I also worry about things like whether the girls would want to ever go live with their dad. I just dont know what goes on in their heads. I'm almost positive Maddy wouldnt. She's my girl through and through. She had the chance to stay there last night, but asked if she please could come home. But what about the other girls? I dont know what I'd do w/o them. I love them dearly, and they really are my life right now. So its just something else that nags at me.

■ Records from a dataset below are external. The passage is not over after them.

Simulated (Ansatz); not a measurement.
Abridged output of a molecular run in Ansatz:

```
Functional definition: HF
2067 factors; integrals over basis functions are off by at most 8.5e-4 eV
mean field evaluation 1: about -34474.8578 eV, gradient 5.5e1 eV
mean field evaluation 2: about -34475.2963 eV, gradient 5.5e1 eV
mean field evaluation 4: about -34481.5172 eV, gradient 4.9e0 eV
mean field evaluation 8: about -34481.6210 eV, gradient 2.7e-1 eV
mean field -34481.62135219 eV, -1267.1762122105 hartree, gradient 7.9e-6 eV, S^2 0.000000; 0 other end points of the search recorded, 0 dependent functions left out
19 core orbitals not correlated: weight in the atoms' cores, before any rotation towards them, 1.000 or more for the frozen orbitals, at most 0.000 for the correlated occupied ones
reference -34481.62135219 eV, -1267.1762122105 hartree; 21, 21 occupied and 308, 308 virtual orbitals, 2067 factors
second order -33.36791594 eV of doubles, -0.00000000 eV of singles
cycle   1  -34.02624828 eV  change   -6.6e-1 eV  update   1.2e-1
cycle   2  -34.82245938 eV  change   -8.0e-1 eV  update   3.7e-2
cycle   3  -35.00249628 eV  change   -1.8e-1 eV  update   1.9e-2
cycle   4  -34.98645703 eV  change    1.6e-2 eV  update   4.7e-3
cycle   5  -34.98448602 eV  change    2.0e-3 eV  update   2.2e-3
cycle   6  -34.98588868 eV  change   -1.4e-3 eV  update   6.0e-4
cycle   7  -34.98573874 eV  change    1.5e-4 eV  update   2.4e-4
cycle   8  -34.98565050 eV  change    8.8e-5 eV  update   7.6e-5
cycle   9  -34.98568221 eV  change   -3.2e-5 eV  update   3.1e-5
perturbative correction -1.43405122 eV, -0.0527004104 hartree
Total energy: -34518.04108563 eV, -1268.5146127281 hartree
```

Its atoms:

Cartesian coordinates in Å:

But since I'm a positive optimistic person, I'm going to finish with something happier. A friend came down for lunch today, and we wandered through the house looking for projects we can work on for little money. (Lord knows there's plenty of things that need done!) We're starting in the big bathroom. I NEED that shower done so I can fix mine. Its just becomming too much sharing my little shower. So we looked at what needs done, what I can do, what she can help me with, and what her husband can to (plumbing, electric). I cant wait to get started on that. (Even if the rest of the bathroom has to wait, at least we'll have a second functioning shower.)
The next project will be Ali's bedroom. I have the 2x4s to frame most of it. Her husband can come run wire to put in outlets and a ceiling light. Then it will have to wait til I can get the rest of the materials...but if I can slowly get a few things here and there, maybe she can have a room sooner rather than later. I'm so excited things are moving in the right direction here.